Daily Mail – January 5, 2011
Archaeologists have discovered a set of tools they believe prove that man sailed the sea tens of thousands of years earlier than previously thought.
Rough axes and other tools thought to be between 130,000 and 700,000 years old were found close to shelters on the south coast of the Mediterranean island of Crete.
Crete has been separated from the mainland of Greece for about five million years, so whoever made the tools must have travelled there by sea, a distance of at least 40 miles.
The previous earliest evidence was of sea travel was 60,000 years ago; in Greece it was 11,000 years ago.
The findings upset the current view that human ancestors migrated to Europe from Africa by land alone.
The Greek Culture Ministry said in a statement yesterday: ‘The results of the survey not only provide evidence of sea voyages in the Mediterranean tens of thousands of years earlier than we were aware of so far, but also change our understanding of early hominids’ cognitive abilities.’

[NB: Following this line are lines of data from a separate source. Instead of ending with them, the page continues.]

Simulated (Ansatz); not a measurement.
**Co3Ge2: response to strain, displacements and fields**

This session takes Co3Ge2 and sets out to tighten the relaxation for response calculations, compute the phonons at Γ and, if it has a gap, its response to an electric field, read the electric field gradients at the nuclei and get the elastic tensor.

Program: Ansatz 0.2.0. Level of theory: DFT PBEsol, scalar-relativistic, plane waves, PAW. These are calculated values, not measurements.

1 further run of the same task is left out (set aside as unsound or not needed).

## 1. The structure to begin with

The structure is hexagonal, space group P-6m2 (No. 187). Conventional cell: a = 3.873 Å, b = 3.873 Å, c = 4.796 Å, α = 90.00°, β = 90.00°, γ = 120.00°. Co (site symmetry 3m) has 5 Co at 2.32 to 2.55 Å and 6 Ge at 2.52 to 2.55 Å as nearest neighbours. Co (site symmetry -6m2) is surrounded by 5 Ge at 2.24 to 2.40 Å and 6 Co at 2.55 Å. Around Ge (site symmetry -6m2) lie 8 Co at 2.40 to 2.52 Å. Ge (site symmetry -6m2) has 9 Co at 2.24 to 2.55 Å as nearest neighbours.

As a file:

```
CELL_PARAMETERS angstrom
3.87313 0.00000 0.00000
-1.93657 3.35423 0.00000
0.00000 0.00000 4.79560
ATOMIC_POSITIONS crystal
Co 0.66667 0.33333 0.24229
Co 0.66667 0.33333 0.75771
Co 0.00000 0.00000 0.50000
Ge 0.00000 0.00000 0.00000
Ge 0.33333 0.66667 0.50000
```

The previous earliest evidence of open-sea travel in Greece dates back 11,000 years.
The tools were found during a survey of caves and rock shelters near the village of Plakias by archaeologists from the American School of Classical Studies at Athens and the Culture Ministry.
Such rough stone implements are associated with Heidelberg Man and Homo Erectus, extinct precursors of the modern human race, which evolved from Africa about 200,000 years ago.
Maria Vlazaki, senior ministry archaeologist, said: ‘Up to now we had no proof of Early Stone Age presence on Crete.’
She said it was unclear where the hominids had sailed from, or whether the settlements were permanent.
‘They may have come from Africa or from the east,’ she said. ‘Future study should help.’
The team of archaeologists has applied for permission to conduct a more thorough excavation of the area, which Greek authorities are expected to approve later this year.